Hello everyone. I just finished course materials in Week 2. When learning about the first step of processing pictures, I had a question in mind. Since it has not been addressed later, I decide to put it here.

Recall when you have a square picture in the training set. Dr. Ng said we convert it to a column vector of length 256 * 256 *3. This is because for any colored pixel can be assigned a value in each of the red, blue, and green axis. However, is that necessary?

If I understand correctly, machine learning tries to solve problems like human beings. On the other hand, as a man not particularly strong in vision, I can decide if a black-n-white photo contains a cat or not, as easily as I do that for its colored version. (I am certain this is true in 99.9% cases.)
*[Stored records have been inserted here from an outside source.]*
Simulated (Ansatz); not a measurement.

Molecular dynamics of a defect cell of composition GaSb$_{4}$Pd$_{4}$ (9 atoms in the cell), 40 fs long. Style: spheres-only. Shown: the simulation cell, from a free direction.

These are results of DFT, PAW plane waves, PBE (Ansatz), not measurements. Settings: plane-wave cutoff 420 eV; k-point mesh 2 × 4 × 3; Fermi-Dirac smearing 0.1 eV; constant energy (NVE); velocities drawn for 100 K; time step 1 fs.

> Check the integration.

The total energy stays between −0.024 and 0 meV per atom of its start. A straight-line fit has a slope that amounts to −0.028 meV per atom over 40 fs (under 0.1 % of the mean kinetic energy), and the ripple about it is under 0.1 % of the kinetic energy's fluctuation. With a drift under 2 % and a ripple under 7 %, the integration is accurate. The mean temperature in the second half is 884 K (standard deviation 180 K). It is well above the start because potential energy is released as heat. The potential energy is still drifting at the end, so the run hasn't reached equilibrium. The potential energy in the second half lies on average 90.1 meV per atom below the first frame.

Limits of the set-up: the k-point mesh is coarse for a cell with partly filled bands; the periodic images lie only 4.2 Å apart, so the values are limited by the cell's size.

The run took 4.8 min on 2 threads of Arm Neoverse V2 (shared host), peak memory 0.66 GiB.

In addition, I can see the total computation complexity grows at least in the square of the vector length, as it gets large. So, if we are only dealing with the black-n-white picture, the vector length is just one third as long, and there are only one third as many weights w to be solved for optimization. In short, the computation amount in the later stages could be no greater than one ninth of the current amount.

We also need to consider the trade-off here. To begin with, converting a colored picture makes one additional layer of neuron, but I would guess the extra complexity here is at most linear, since we are mapping a 3-tuple to a 1-tuple on each pixel, under some certain rule.

The real problem should be the training effect. How many uncolored pictures do we need to feed computers to achieve a comparable precision in cat-detection? We are still likely to speed up if we need no more than ten times as many uncolored pictures.

Would this be an interesting finding? Please let me know your opinions. Thank you for your time.